[ZODB-Dev] Server-side caching

Mon Feb 13 14:49:20 UTC 2012

On Mon, Feb 13, 2012 at 5:06 AM, Pedro Ferreira
<jose.pedro.ferreira at cern.ch> wrote:
> Dear Jim,
>
> Thanks for your answer.
>
>
>> The OS' file-system cache acts as a storage server cache.  The storage
>> server does (essentially) no processing to data read from disk, so an
>> application-level cache would add nothing over the disk cache provided by
>> the storage server.
>
>
> I see, then I guess it would be good to have at least the same amount of RAM
> as the total size of the DB, no? From what I see in our server, the linux
> buffer cache takes around 13GB of the 16G available, while the rest is
> mostly taken by the ZEO process (1.7G). The database is 17GB on disk.

Having enough ram to hold your entire database may not be practical.
Ideally, you want enough to hold the working set.  For many applications,
most of the database reads are from the later part of the file.  The working
set is often much smaller than the whole file.

>
>
>> Also note that, for better or worse, FileStorage uses an in-memory index
>> of current record positions, so no disk access is needed to find current
>> data.
>
>
> Yes, but pickles still have to be retrieved, right?

Yes, but this is better than having to do disk accesses to get the meta
data needed to find the records.

> I guess this would mean
> random access (for a database like ours, in which we have many small
> objects), which doesn't favor cache performance.

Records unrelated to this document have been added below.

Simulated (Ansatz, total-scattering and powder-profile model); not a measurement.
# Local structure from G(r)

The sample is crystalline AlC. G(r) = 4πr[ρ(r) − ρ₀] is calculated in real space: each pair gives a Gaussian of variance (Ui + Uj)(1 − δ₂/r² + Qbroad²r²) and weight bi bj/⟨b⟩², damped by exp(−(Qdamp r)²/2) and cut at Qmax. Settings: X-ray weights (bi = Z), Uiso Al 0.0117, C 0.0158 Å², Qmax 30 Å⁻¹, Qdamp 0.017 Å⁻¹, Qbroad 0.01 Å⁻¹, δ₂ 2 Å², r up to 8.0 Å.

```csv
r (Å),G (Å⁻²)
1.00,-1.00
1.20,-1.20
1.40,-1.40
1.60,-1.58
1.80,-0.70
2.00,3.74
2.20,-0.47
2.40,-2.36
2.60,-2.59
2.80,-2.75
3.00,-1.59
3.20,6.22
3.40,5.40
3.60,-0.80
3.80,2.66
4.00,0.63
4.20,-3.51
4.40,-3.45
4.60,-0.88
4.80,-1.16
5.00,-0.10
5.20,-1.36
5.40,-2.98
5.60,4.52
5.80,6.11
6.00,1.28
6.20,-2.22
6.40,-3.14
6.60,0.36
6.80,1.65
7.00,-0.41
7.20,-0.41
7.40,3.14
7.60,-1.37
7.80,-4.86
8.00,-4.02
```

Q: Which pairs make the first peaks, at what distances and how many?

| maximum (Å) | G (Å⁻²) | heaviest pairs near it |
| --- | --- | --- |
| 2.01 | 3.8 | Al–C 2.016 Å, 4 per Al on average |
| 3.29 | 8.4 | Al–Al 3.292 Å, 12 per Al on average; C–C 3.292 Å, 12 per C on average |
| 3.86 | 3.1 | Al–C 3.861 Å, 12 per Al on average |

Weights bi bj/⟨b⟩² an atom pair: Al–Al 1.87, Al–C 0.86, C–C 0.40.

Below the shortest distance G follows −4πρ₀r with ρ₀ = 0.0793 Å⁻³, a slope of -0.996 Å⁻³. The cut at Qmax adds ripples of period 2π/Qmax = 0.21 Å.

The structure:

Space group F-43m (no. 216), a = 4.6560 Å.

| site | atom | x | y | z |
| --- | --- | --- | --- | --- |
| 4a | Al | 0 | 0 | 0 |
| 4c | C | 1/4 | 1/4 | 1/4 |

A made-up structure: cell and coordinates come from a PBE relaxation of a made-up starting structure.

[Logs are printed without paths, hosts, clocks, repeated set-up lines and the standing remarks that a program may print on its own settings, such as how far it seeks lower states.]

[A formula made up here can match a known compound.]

I don't see how this follows.

...

>> In general, I'd say no.  It can depend on lots of details, including:
>>
>> - database size
>> - active set size
>> - network speed
>> - memory and disk speeds on clients and servers
>> - ...
>
>
> In any case, from what I see, these client caches cannot be shared between
> processes, which doesn't make them very useful , in which we have many
> parallel processes asking for the same objects over and over again.

The caches are still probably providing benefit, depending on how large they
are.  If you haven't, you should probably try using the ZEO cache-analysis
scripts to get a better handle on how effective our cache is and whether it
should be larger.

It's true that storing the same data in many caches is inefficient.

I imagine that someone will eventually figure out how to use
memcached to implement a shared ZEO cache, as has been done
for relstorage.

At PyCon, I'll be presenting work I've been doing on a load
balancer that seeks to avoid sharing the same data in multiple
caches by assigning different kinds of work to different workers.

Jim

-- 
Jim Fulton
http://www.linkedin.com/in/jimfulton